Kevin Harvick blasted Stephen A. Smith for saying NASCAR drivers are not athletes, taking the debate to the Speed podcast and arguing that anyone who does not understand racing should stay out of the argument. Harvick said Smith was chasing clicks and speaking on a sport he knows nothing about.
“If you don’t know anything about racing, just keep your opinion to yourself because you shouldn’t even have an opinion if you don’t know anything about a sport,” Harvick said. He added that Smith was “looking for clicks on something he knows absolutely nothing about what he’s talking about.”
The dispute started after Smith said NASCAR drivers “don’t count” in the athlete category while responding to a fan who called Richard Petty one of the greatest athletes. Smith argued that driving a car is not the same as other sports, saying, “You’re driving a car! I’m being honest, it’s a great sport. But come on, bro. Getting behind the wheel of a car is not the same. You can be behind the wheel of a car in your 60s and 70s, for crying out loud. A golfer is not an athlete. A NASCAR driver is not an athlete,”

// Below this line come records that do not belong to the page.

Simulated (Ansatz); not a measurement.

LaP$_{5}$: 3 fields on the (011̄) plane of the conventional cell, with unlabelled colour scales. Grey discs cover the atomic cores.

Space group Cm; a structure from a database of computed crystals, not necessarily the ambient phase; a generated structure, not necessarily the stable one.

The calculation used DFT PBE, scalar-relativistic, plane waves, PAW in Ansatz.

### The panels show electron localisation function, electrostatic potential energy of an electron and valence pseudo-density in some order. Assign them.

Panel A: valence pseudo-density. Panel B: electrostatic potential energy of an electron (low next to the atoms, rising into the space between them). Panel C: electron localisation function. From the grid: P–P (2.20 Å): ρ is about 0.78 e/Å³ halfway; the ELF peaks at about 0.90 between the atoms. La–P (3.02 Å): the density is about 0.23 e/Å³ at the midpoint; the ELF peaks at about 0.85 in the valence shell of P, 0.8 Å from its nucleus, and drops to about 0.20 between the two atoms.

Harvick tried to answer that argument with numbers. He said he had Polar make him a smartwatch to wear during races, and the first race showed over 3,000 calories burned. Harvick said the company called him back because it thought something was wrong, so he wore a replacement watch, which showed close to 2,500 calories burned. He said those kinds of caloric burn levels or heart-rate changes are only seen in marathon runners.
The numbers are central to the broader fight over what counts as athletic effort. A NASCAR driver can burn anywhere from 2,500 to 5,000 calories during a race, while NBA players can burn 900 to 1,000 calories in around 20 minutes and 1,200 to 1,500 calories when they play 30-plus minutes. That comparison has helped fuel a debate that has now pulled in multiple drivers.
Denny Hamlin said a normal person’s body is not trained to do what NASCAR drivers do. “The strength and the stamina is the part that no casual person would be able to do. If you’re going to use that part of the definition, we are absolutely athletes, and he’s incorrect,” Hamlin said.
Ryan Preece also weighed in, saying, “I’d love for him to go tumbling 13 times, have black eyes, and show up next week doing what you got to do,” a reference to the kind of punishment drivers can take and still return to race. Harvick later pushed back again on Smith’s relevance jab, saying, “Do I look like somebody that needs to be relevant? I am relevant. I have a show that airs nationwide every weekday for two hours on radio after I have a national number one morning show on television or two hours every day for the last 14 years. What are you talking about? This is the problem. Can we grow up? Can we grow up?”
The back-and-forth has turned into a public referendum on NASCAR’s physical demands, with drivers using calorie counts, endurance and crash recovery to argue their case. Smith has already made clear where he stands. The drivers are responding with the one thing they think settles it: what their bodies go through when the green flag drops.